Introduction

In this theoretical setting I will be acting as a data analyst for a fitness company looking to improve their recommendations for new members based on their fitness goals.

Clean

In data cleaning we started with data uniformity, converting column names and character data points into lowercase as well as trimming any unnecessary values e.g. hidden spaces.

Next, we re-coded the gender column to ensure all factors were either male or female, converting possible data points “m” to male, and “f” to female.

We then converted the age column to integers in the case that information was entered into as a type that may not be recognized later in our exploration.

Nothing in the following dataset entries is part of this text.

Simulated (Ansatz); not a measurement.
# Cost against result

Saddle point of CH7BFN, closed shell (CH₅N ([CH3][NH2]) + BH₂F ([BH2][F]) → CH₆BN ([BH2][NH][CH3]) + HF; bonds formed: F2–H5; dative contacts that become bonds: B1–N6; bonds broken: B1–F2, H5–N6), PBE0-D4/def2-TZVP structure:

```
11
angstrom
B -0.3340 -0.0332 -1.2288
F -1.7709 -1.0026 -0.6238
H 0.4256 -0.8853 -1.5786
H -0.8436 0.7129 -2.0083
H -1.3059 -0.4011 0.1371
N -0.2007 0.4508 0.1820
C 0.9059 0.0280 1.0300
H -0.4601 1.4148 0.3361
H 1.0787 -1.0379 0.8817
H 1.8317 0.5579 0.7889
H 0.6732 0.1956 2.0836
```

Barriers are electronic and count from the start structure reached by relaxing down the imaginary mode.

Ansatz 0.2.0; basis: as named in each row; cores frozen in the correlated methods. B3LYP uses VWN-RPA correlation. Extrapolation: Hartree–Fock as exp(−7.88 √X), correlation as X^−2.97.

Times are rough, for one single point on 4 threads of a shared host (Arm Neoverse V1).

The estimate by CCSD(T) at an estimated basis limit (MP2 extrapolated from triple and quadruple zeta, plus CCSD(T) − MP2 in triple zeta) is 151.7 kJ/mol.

Finally, we filtered age to only include the age range of 10-100, and weight to only include 60-600 lbs. as anything outside of these would most likely be a mistakes or outliers and of course dropped any duplicate entries.

QC: Missingness and Uniqueness by Column
column n_na n_unique
age 0 42
gender 0 2
weight_kg 0 532
height_m 0 51
max_bpm 0 40
avg_bpm 0 50
resting_bpm 0 25
session_duration_hours 0 147
calories_burned 0 621
workout_type 0 4
fat_percentage 0 239
water_intake_liters 0 23
workout_frequency_days_week 0 4
experience_level 0 3
bmi 0 771
weight_lb 0 532
hours_per_week 0 297

Explore

In this section, we will investigate the relationships between demographic and behavioral factors—such as gender, workout type, and weekly exercise duration—and key health outcomes including body fat percentage, estimated cardiovascular fitness. Our goal is to identify meaningful patterns that may inform recommendations for new gym members based on their fitness goals.

Body Fat and Workout Type

As you can see from the scatter plots there is a clear and distinct negative correlation between body fat percentage and hours per week spent in the gym.

HITT and cardio show the strongest negative correlation between hours of exercise per week and body fat. Strength and yoga show a strong negative correlation as well, however not as profound.

There doesn’t seem to be any significant correlation between body fat percentage and max BPM.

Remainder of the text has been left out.